THE BUSINESS EXECUTIVE AS EDUCATOR
The sleek car that zoomed past sported a sticker telling passers-by that the owner was a ‘proud parent’ of a child at a certain institution. The pride of course was for the fact that this institution was exclusive to the privileged elite on account of its appallingly high tuition fee. My initial reaction was openmouthed disbelief. Eventually it sank in… the reason for the parent’s pride was not the child’s achievement or act of merit, but the fact that they could pay that outrageously high fee for a select, exclusive education. The distasteful sticker was issued, of course, by the school itself. The particular school happens to be top-notch within a system that metes out education according to buying power. It consists of schools varying in standards of education and resources according to the tuition fee rates. Such a system helps to perpetuate a rigid social stratification based on class, utterly ruining any semblance of meritocracy within which an education system truly delivers, making social mobility possible.
This is marketized education at its worst; education reduced to a commodity. It defies the idea that education is a universal birthright to better the lives of all human beings, and is an affront to egalitarian social ideals. And yet this marketization of education in urban Pakistan has been subtly under way since years, and no one batted an eyelid. Its consequences which are only beginning to show up, are nightmarish, privileging the financial elite by education, enabling them to be at the helm of positions of power and influence in the bureaucracy and industry, media and education. Those denied the privilege for their financial inability are forever condemned to menial working class positions demanding clerical servility to perpetuate the system made by and for the financial elite.

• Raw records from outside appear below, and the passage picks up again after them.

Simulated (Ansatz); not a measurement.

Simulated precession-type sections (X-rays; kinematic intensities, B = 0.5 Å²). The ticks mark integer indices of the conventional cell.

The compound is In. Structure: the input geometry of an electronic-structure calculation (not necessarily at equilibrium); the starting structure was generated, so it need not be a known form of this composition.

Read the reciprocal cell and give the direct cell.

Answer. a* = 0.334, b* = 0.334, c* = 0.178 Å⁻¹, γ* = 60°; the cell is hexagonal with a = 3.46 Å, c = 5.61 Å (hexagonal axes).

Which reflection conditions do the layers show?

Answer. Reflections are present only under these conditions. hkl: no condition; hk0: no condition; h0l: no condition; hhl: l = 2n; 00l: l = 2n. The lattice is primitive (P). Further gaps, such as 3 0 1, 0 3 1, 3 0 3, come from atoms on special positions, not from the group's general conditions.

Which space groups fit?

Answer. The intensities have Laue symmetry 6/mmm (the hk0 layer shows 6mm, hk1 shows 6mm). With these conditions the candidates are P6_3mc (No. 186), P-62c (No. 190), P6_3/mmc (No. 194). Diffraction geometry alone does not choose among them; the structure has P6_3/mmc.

This has largely been made possible through the rise of the business executive as educator and policymaker. Graduates in business, marketing and management run administrations of educational institutions, equipped with all the clever arts of moneymaking, profiteering, competing and selling. They have never stood on the giving end of a classroom, are completely ignorant of human psychology and educational philosophy, unaware of the nuances of the complex process of learning. Trained in the art of selling for profit, they lack the vision to educate for the sake of education. They educate for business, and so function as indispensable, core elements of the commercialized private schooling system.
The great irony is when this system places the average business graduate as educational administrator over the academic, making and dictating educational policy. Such policy then is driven primarily by the profit motive. In this commercialized milieu, the educator, teacher and giver of knowledge is a worker in the system serving a clientele that generates the money. Hence the client is cosseted to perfect satisfaction for his money, and the educator slavedriven to provide that to impossible perfection. Teachers in Pakistan’s private schools continue to be heavily overworked and perpetually underpaid.
The subjugation of the academic to the professional businessman is at the core of the marketization of education. Business graduates trained to keep up the utilitarian-capitalist economy administer the system, making policy that utterly lacks any understanding of the functions and nature of education as well as any genuine concern for social uplift, human empowerment and liberation through education. In my experience as a teacher, I have come across among most urban English-medium private schools a systematic and deliberate trend discouraging value education and traditional disciplines like oriental languages or religious studies because they have little material worth in a cutthroat economy. Students graduate with the ruinous notion that a spattering of accented English gives them the right to social superiority and is enough to sweep anyone off their feet; or that a skill at gadgetry is of highest value in landing oneself a high paying job. Their years of education often fail to humanize, enlighten and enrich them with wisdom, compassion or humility even as they sport all the paraphernalia of wealth and good taste. They are perfectly finished products of the system- cogs in the machine, and yet unable to truly live the enervating yet edifying epic struggles of human life.
In the private education system, the business graduate not only takes the fattest cheque home, he helps to keep in place the system that created him and put him over the educator, visionary and academic. The human products of marketized education are a tawdry triumph of this system that privileges a particular social class over the rest.